Communists have no plans for election alliances – deputy leader

MOSCOW, August 25 (Itar-Tass) —— The Communist Party’s leadership does not intend to form alliances with other parties before the elections to the Duma, but it will be ready to cooperate in monitoring the vote counting.

“I’m for an alliance with anyone who can help ensure fair elections,” State Duma deputy speaker, First Deputy Chairman of the Central Committee of the Communist Party Ivan Melnikov told the media.

“We can discuss the issue of cooperation on some specific issues. If someone else exerts efforts along these lines and joins our efforts, that’s fine, we do not mind,” he explained. Melnikov said the Communists were ready to cooperate with political parties, public organizations and non-systemic opposition in counting the election returns, in particular, to exchange protocols. “For this there will not have to be special arrangements. If they are ready to make efforts to monitor elections at polling stations, we shall not reject anyone’s help,” he stressed.

Speaking about a possible alliance with the Fair Russia party (a similar idea had previously been expressed by Fair Russia leader Nikolai Levichev) Melnikov recalled that over the past two years the two parties were trying to communicate. First, joint action was about to be taken on a message to the Constitutional Court requesting the abolition of the unified state exam. Then Fair Russia first signed it, but later withdrew the signature. After that, according to the deputy speaker, they acted hesitantly during the demarche of the Duma opposition after the regional elections of 2009.

“Once again, they will find new arguments to lean against the authorities,” said Melnikov.

Number one on the federal list of the Communist Party in December’s State Duma elections will be the party’s leader, Gennady Zyuganov, and the list itself will carry ten names, Melnikov announced.

He said the likely nominees (except for Zyuganov) were still being discussed, and the full list would be presented at the Congress of the Communist Party on September 24. Melnikov said that “in the top ten there will be people who will actively work across the country.” In all, the list of the CPRF will carry approximately 600 names, Melnikov said. Also, he said the Communists were planning to renew a quarter of their faction. Melnikov said that on the lists there would be present young people alongside experienced politicians, as well as many women.

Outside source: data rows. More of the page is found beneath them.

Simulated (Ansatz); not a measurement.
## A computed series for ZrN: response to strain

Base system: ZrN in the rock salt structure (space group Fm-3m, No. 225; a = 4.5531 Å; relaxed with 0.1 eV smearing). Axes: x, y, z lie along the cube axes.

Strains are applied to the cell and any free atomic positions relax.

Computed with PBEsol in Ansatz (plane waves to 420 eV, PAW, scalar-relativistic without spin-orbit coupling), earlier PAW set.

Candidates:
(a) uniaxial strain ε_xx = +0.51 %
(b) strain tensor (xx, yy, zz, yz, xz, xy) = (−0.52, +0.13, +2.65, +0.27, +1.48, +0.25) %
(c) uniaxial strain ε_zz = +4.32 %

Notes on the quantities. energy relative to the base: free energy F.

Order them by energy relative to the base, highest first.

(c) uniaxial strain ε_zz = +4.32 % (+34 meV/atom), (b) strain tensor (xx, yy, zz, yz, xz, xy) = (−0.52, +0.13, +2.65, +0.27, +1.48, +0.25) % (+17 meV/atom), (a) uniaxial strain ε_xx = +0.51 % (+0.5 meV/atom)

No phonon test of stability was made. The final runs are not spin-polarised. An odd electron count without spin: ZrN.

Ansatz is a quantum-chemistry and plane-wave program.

The State Duma’s deputy speaker also said that in the upcoming elections the Communists planned to use half a million observers, election commission members and media workers. In general, the Communist Party had set itself a task to win more than 30 percent of the votes.

“We will strive to get more than 30 percent, but this task will be a difficult one,” said Melnikov, adding that in case of the success of that “normal scenario” the Communist faction in the State Duma would get more than 100 seats. No pessimistic scenario is considered.